“Wall Street is the only place that people ride to in a Rolls Royce to get advice from those who take the subway.” The greatest investor of all time, Warren Buffet precisely brought out the relevance of investment banking in today’s world. The investment bank aims to maximize the revenues through the execution of a range of financial transactions. The main objective of investment banks is to advise governments and businesses for the procurement of their finances and the organization of their financial plans. Investment banks provide a plethora of operations like advisory and mediation, they have to play a significant role in mergers & acquisitions as well. 

Their clients include institutional fund managers, governments, corporations, exchange-listed companies, and High Net Worth Individuals. They provide a range of services like asset management, risk management, research, and development of products and services. Their products include futures, options, derivatives, FY, bonds, treasury products, collars, swaps, caps, floors, structured finance, FRAs among others.

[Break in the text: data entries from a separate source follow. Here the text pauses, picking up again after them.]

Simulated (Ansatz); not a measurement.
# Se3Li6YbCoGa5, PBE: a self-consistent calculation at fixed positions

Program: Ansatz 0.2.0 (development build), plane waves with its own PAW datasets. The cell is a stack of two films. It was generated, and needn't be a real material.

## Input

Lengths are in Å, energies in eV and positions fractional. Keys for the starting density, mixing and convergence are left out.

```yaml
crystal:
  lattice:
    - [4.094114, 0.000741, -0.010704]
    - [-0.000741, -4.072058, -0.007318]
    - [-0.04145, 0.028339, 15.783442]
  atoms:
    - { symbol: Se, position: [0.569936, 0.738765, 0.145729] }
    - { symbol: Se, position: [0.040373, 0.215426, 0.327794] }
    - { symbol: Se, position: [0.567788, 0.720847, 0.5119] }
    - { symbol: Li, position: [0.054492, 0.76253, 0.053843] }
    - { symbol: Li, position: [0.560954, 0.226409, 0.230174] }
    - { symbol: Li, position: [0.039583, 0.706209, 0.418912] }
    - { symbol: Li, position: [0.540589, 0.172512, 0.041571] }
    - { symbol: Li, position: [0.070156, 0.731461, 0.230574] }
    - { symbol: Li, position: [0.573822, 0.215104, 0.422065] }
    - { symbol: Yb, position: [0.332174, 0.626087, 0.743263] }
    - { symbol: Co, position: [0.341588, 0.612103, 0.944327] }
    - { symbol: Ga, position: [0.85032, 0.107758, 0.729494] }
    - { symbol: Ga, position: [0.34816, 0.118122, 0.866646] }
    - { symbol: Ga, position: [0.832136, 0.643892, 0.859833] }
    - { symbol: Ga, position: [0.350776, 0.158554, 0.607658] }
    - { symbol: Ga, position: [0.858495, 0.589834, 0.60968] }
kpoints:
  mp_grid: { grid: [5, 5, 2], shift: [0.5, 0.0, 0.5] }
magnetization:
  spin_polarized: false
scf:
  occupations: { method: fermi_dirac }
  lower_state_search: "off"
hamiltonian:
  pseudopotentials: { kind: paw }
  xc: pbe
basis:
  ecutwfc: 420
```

The main source of revenues of Investment banks is derived from commissions they receive by breaking deals between parties. So, it is directly proportional to the size of the deals they can ensure! They also earn revenues by accruing traders for investing money in capital and derivative markets. Investment banks receive servicing fees for their asset management roles. They get fees for their advisory roles as well. They earn a certain proportion of revenues from dividends also. Another source of income is from underwriting stocks and bonds. A huge source of their funds is diverted towards research and development.

The main distinction between the functioning of a commercial bank and an investment bank is that a normal bank makes money by charging interest on the money lent, whereas an investment bank sells services to the governments, corporations, and fund managers.

One of the main functions of Investment Banks is the underwriting process wherein they raise capital through selling stocks or bonds to the investors on behalf of the firms. Bankers help them raise capital by marketing these firms. A prospectus with a price range is prepared. Then, institutional investors commit at a price. The Book of demand is built and then the price is set to ensure clearance.

In the facilitation of M&A, I-banks work for acquisition strategy, set acquisition criteria, start searching for the target, and then devise a planning strategy. Then they devise valuation. After this, they go on to continue negotiation and due diligence. Finally, they prepare the finance & sale contract, and then it is being implemented. I-bankers work with the government to raise money and sell securities. Similarly, they work with companies to go public (IPO), raise capital, provide research, and financial advice. They work with Institutional Investors to manage money. 

Some of the top Investment Banks are Bank of America, Barclays, Citi, Credit Suisse, Deutsche, Goldman Sachs, J. P. Morgan, Morgan Stanley, etc. Investment banks have employed traders, who go on to trade everything from currencies to derivatives. High-quality research attracts firms to a particular bank. And their contacts with Investors make it easy to raise money. 

The real estate agents are selling properties ranging from hundreds of thousands of dollars to millions of dollars. They make 5 to 6% on each of the deals. For 1 million $ deal, they would get $50,000. Now Investment Bankers sell companies, with deal values ranging from millions to billions. Deals less than $ 1 billion will fetch 1% of the commission and more than that might lower down to 0.1%. 0.1% of $50 billion is around $50 million. Now if we look at the expenses of these banks, we’ll find they need a workplace and the employees. They don’t need ATMs like a commercial bank or production facilities like a factory. The expenses of meetings are incurred by clients. And even if not, they don’t stand in front of the multi-million profits they make. Around 50-60% of the revenue goes to the bankers themselves. Thus, the low expenses and high revenues are the causes behind Investment banks making super-profits. 

A few models that I-banking utilizes are as follows:

Flow Monster: This business model is based on quality-driven research, efficient technology, a competitive pricing model, and strong sales.

Product Specialist: As the name suggests, it is centered around a particular product or service. The managers should have entire knowledge: what distinct features does that particular product have.

Risk Manager: Centred around risk-centric approach. Calculated and intelligent risks are being taken.

Regional Champion: It cross-sells risk management and financing modules to its existing clients.

Primary Markets Powerhouse: It focuses on an advisory role and less frequent deals.

A focussed approach is required to ace in the highly competitive markets of today. Another feature required to survive in the tough market is intense discipline and a detailed understanding of its clients. The functions of Investment banks are quite complex and multi-layered. Financial technology plays an important role in simplifying these functions. I-banks should go with the models that are perfectly suited to the evolving times and in sync with the technological prowess. A keen understanding of the economy and financial ecosystems are necessary as well. The reduction of operational costs with technological advancements might be the way to survive in the hyper-competitive world. A client-centric approach will always ensure increasing returns. It is becoming tougher and tougher to survive in the capital markets and the I-banks have their task cut out.

And as Warren Buffet quotes, “It takes 150 years to build an investment bank and only five minutes to convince you to sell me preferred stock in it at a 10% interest rate.”